21 Mar 2013
GOOD BEHAVOUR in pets is best encouraged with a mix of carrots and sticks. The government's proposals around ‘tax and procurement' seem to apply that principle to the way business conducts its tax affairs. A ‘good' record puts you in with a chance of government business; a ‘bad' record will probably shut you out.
In many ways that is fair enough. A business that wants to benefit from publicly-funded business should be prepared to follow the rules laid down on the public's behalf by the government, and those rules must include tax. The difficulty is defining ‘good' and ‘bad'.
Further reading
The brief consultation document that came out in mid-February on this issue had a laughably short window for responses. It says something about the draft proposals that 50 bodies, including the CIoT, responded; ours and many others had some trenchant criticism of the proposals. Thankfully the response document, published with the Budget, shows the government has listened and made many changes.
The headline change is probably that the ‘occasion of non-compliance' operates on or after 1 April 2013, instead of going back ten or more years. Next, an occasion of non-compliance will primarily be something caught by the GAAR, the ‘Halifax' principle, or a failed DOTAS scheme. References to Targeted Anti-Avoidance Rules (TAARs) in this area have gone, which makes the rules much clearer.
All of that is very welcome but the most useful practical change in many ways is how groups have to apply the rules. The initial proposals were in terms of the group - potentially a worldwide multinational - having to certify compliance with TAAR and equivalent in every territory they had operations. Thankfully, the requirement will now be in terms of the ‘economic operator', i.e. the organisation that is really going for the contract. And to make sure there is a level playing field, foreign bidders will have to self-certify their compliance with equivalent local tax rules.
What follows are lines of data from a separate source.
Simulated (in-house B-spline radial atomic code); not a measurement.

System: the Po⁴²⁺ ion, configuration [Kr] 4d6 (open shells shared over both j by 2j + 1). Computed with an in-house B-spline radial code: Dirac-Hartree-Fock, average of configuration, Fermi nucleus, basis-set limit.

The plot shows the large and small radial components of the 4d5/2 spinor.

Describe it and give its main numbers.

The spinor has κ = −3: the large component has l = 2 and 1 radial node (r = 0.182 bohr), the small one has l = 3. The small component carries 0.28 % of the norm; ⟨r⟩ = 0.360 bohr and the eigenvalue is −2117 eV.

Overall, we seem to have got to a reasonably sensible position and one has to say that the consultation has been effective. Hopefully the government will not take it as a sign that future consultations should be on a nine working day timescale.
This is not an academic subject: it affects whether the UK can get its public contracts carried out by the best people and whether businesses interested in such projects can operate in a sensible environment. The proposals now seem to encourage good future behaviour, which is as it should be, with pets as with taxpayers.